The Thursday before the final weekend of Ivy League play is usually the last practice of the season for the men’s basketball team. The players announce the end of the afternoon sessions and sometimes they even start counting down to the final workout days in advance.

Yesterday, that was not the case.

“It was really weird,” Yale captain Ime Archibong ’03 said. “That could have been the last practice of the year, but it did not feel like it.”

The Bulldogs sure hope it wasn’t, and with a pair of victories this weekend, Yale will have reason to practice come Monday.

With two wins this weekend against Harvard and Dartmouth, the Bulldogs will keep themselves in the hunt for the Ivy League championship and a postseason berth. To close out the regular season, Yale (17-9, 9-3 Ivy) hosts Harvard (14-10, 7-5) Friday night at 6 p.m. at the John J. Lee Amphitheater and entertains Dartmouth (9-16, 2-10) Saturday at 7 p.m. An Eli sweep combined with a Princeton loss in its final three games, and Yale captures at least a share of the Ivy League championship.

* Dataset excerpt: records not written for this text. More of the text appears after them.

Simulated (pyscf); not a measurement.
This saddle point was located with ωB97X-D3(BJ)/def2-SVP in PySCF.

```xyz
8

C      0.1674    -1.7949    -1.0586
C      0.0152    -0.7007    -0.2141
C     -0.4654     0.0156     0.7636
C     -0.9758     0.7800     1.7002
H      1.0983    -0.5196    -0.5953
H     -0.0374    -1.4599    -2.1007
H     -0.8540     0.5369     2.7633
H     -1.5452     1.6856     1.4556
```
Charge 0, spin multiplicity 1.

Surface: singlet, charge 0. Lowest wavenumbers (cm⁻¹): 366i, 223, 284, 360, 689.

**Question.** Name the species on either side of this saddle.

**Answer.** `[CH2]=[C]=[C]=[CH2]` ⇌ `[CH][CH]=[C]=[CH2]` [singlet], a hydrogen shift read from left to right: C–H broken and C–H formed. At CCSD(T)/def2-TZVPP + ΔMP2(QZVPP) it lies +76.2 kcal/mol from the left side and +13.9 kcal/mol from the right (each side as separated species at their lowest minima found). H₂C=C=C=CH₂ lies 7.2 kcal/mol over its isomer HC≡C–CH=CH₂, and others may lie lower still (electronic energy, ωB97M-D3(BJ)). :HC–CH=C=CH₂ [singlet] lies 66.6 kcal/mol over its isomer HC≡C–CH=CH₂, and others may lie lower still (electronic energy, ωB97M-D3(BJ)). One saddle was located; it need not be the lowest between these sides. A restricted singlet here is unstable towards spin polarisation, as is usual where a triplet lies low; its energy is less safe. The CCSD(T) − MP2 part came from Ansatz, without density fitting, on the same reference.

If Princeton wins out, the Tigers win the Ivy League championship outright, but a 19-win Yale team would have a legitimate shot at an invitation to an expanded NIT. If Yale, Penn and Princeton all win their games this weekend (Penn and Princeton travel to Cornell and Columbia) and Penn beats Princeton in the league finale, the league regular season would end in a three-way tie for the first time since its inception in 1956.

If the three-way tie scenario unfolds with the contenders finishing 11-3, a two-game playoff would be held to determine the league’s representative to the NCAA tournament.

But all is contingent on two Yale wins this weekend.

“It is extremely difficult to keep out all of the what-ifs,” Edwin Draughan ’05 said. “I think our team is doing a really good job of this.”

The Crimson are mathematically alive in the Ivy League championship race, and history demonstrates Harvard does not skimp on its efforts in the season’s final games. In the last seven seasons, Harvard has posted a 13-1 record in the Ivy season’s final weekend.

The Crimson have the added incentive of playing spoiler against their arch-rival and ending a three-game skid against the Bulldogs.

“We know they are going to come out real strong because it is Yale-Harvard,” Draughan said.

In the team’s first meeting this year, that is exactly what the Crimson did, jumping out to a 38-22 halftime lead. The second half was all Yale, though, as the Bulldogs went on a 40-11 run en route to a 66-57 win.

While the second half of that game was one of the best Yale has played all season, the Bulldogs, fresh off two emotional losses last weekend, do not want a similar letdown at the start of the game.

“We have reached the point where we are good enough and smart enough to avoid [a letdown],” Archibong said. “I really think we are past that.”

Archibong added that with help from an energized crowd in what should be a jam-packed Lee Amphitheater, summoning energy and intensity should not be a problem for the home team.

The Elis biggest challenge will be containing Harvard’s Patrick Harvey, the second leading scorer in the league at 19 points per game.

An Ivy Player of the Year candidate, Harvey is part of a talented Crimson backcourt that, on top of its scoring prowess, is one of the best defensive units in the league. The Eli backcourt of Draughan and point guard Alex Gamboa ’05 will need to be sharp against the pesky Crimson defenders.

The Yale guards will also need to get T.J. McHugh ’03 and Josh Hill ’04, Yale’s big men, involved in the offense. Teams have put more defensive pressure on McHugh and Hill of late, weakening Yale’s inside-outside, double threat offense.

McHugh had one of his best weekends of the year the first time the Elis played the Crimson and the Big Green (Yale won that meeting 73-55). McHugh won Ivy League Player of the Week honors for his efforts that weekend, averaging 13 points and eight rebounds in the two games.

Yale head coach James Jones said forward Paul Vitelli ’04, the Ivy League’s leading rebounder, has practiced all week after injuring his knee against Princeton, and should be 100 percent for this weekend.